First of all, there is no reason to be afraid. Not only big corporations having terabytes of data can use data-warehouses. If you have a complex domain model and a few databases with millions of records here and there it might be useful to create a separate database instance for performing analytical queries and generating reports. Also, don’t believe people who say that you will need years to build a simple DW. You don’t need more than 4 weeks to develop DW that will bring some value to your business.
It’s very important to think about the architecture of your DW as it will define tools and procedures that will be used. To make it simple: ‘Inmon VS Kimball‘ is the question you need to answer:
In Inmon’s paradigm all information is stored in 3rd normal form. Basically, the schema of your DW will be similar (more or less) to the schema of your transactional database. Inmon’s paradigm is good for creating large centralized data warehouses that will serve the whole enterprise. It’s a top down approach that requires more upfront design. The performance in this model isn’t as good as in Kimball’s model because data is normalized.
In Kimball’s paradigm you start building several databases (known as data marts) that will serve individual departments of your business. In this model DW is a combination of all data marts. The dimensional model, that is used to store data, simplifies the schema significantly and, as a result, gives you much better performance. As for me I prefer Kimball’s paradigm as you don’t have to design the whole DW upfront. You can start with creating a single data mart and it can be done by one person in a month.
Read about Kimball’s model
The best thing you can do is to buy this book “The Data Warehouse Toolkit, 2nd Edition: The Complete Guide to Dimensional Modeling”. It’s a good overview of the dimension model, which will help you if you don’t have any experience in building a DW. It helped me a lot. Highly recommend it to everyone interested in the topic.

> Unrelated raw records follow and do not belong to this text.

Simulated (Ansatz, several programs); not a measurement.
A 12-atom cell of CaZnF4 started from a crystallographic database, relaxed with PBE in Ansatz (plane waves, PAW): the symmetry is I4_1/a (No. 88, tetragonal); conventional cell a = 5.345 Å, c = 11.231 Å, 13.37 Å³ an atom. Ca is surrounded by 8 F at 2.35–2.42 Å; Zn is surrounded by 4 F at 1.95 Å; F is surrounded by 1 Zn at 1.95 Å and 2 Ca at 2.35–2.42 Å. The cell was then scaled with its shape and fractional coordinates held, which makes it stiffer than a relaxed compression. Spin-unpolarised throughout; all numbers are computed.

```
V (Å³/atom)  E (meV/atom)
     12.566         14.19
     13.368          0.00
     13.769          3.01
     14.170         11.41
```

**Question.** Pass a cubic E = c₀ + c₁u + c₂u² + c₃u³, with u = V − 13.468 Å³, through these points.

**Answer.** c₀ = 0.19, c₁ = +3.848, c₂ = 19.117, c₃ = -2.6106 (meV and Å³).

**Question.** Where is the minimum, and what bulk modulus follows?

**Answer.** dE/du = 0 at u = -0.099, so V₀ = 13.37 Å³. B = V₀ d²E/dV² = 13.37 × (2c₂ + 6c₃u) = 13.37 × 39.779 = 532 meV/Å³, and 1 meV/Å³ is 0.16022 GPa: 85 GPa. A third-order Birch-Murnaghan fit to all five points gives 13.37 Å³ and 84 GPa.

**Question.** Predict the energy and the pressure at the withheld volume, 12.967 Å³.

Choosing a DBMS for your DW is a very important step. And it’s not an easy decision to make. There are two options you can choose from. If your dataset is rather small you can choose a familiar row-oriented database (such as Postgres). Just having data denormalized will improve performance. But if your database is huge it’s time to put on big boy’s pants and look at column-oriented storages:
- Row-oriented database are stable, reliable and familiar to everyone. They are perfect for transactional operations but not so good for analytical queries.
- Column-oriented databases are not very mature. As a result, they are hard to administrate, hard to find any documentation about, and they are not as reliable as row-oriented databases. It isn’t surprising taking into account the fact that these databases have been developing only for a few years. But they can give you something that MySQL can’t – performance. From my experience, they are AT LEAST 10 TIMES FASTER for complex analytical queries.
My advice would be to load some data into your favorite row-oriented database and check the performance. And ONLY if you are not happy with it go and try MonetDB, LucidDB, Infobright or some other column-oriented DBMS.
If you decided to go with a column-oriented database I can give you some advice about two databases I had experience with:
The biggest benefit you’ll get if you choose to use Infobright is that fact that it’s a mysql engine. You can use your favorite driver to connect to it (so you can use any language, any platform) and you won’t have to learn a new dialect of SQL. It’s a very solid product but the free version has severe limitations - you can use only bulk upload. No inserts, updates or deletes.
The distribution includes it’s own jdbc driver. If you are a ruby or a python developer you are out of luck. In addition, their site doesn’t contain any decent documentation. It’s just a collection of reference-like wiki page, most of which contain only a brief description of some crazy parameters such as processorMaxBytes or databaseShadowLogIncrementSize. I am 100% sure that most of all luciddb users will never change them. On the other hand, the free version of LucidDB doesn’t have any limitations.